The specific wording of the theme for our meditation tonight is the last part of those verses: “Not what I will, but what You will.”

Those verses are just a part of St. Mark’s account of Jesus in Gethsemane three times both praying such a prayer by Himself and then returning to find the disciples asleep. Though St. Mark’s account is unique for describing the substance of Jesus’s prayer before giving the actual words, all three so‑called “synoptic accounts” report this struggle between Jesus’s human will and the divine will Jesus shared with the Father—the divine will they shared by virtue of their being two persons of the same, One God. Again and again, in a long, desperate struggle, Jesus was falling on the ground, praying for the same thing, saying the same words, essentially asking that the hour, the terrible anguish or unspeakable torture, might pass from Him, or pass by Him without touching Him. Jesus was probably praying fully prostrate like others whom the Bible tells, lying on the ground like a worm, while Jesus’s human will in prayer tried to impose itself on His divine will, or at least as close to trying as one can come without sinning. For, after the expression of the human will, when Jesus says, “Remove this cup from me”, comes submission to the divine will, when Jesus says, “Not what I will, but what You will.”

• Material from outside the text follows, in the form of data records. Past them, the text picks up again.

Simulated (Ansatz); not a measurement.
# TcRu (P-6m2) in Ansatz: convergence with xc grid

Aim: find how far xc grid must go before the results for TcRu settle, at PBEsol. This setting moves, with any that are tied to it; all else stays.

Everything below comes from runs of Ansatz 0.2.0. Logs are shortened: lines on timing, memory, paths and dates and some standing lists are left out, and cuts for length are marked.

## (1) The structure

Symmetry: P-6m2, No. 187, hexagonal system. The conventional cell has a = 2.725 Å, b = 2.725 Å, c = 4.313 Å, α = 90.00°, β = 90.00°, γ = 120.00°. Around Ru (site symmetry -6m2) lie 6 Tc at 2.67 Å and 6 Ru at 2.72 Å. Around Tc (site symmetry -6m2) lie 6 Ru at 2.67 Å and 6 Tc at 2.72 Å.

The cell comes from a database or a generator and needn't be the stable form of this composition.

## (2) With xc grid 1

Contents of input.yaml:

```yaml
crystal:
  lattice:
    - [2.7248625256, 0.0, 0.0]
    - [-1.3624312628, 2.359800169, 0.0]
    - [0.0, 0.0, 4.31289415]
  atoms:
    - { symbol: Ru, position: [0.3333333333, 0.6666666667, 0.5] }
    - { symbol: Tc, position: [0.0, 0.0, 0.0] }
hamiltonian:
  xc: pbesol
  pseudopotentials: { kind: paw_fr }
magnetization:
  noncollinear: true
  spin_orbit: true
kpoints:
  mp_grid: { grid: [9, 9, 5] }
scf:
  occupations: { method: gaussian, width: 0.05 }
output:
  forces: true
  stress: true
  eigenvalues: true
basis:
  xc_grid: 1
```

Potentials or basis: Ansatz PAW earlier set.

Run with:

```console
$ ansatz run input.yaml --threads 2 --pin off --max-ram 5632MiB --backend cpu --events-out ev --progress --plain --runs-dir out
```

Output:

In the struggles of the human will that I mentioned at the outset—parent and child, husband and wife, boss and employee, and even two peers of any age or gender—there can be cases where it really does not matter, either who does something, what they do, or where they go. But, there can also be cases in which such things do matter: for example, children who ask for something bad for them or want their parents to let them do something wrong. Too often, when it come to our relationship with our Heavenly Father, we are like such children, are we not? We want to impose our human will on His divine will. Like Jesus, we know all things are possible for God (at least all things in keeping with His nature and attributes), and so we approach Him like a genie who owes us our three wishes or wants: maybe health, wealth, and happiness, the blessings the so‑called “prosperity gospel preachers” would have us “claim”. Instead, we should confess as we will in our closing hymn, “My will is wrong beyond all measure, / It does not will what pleases [God].”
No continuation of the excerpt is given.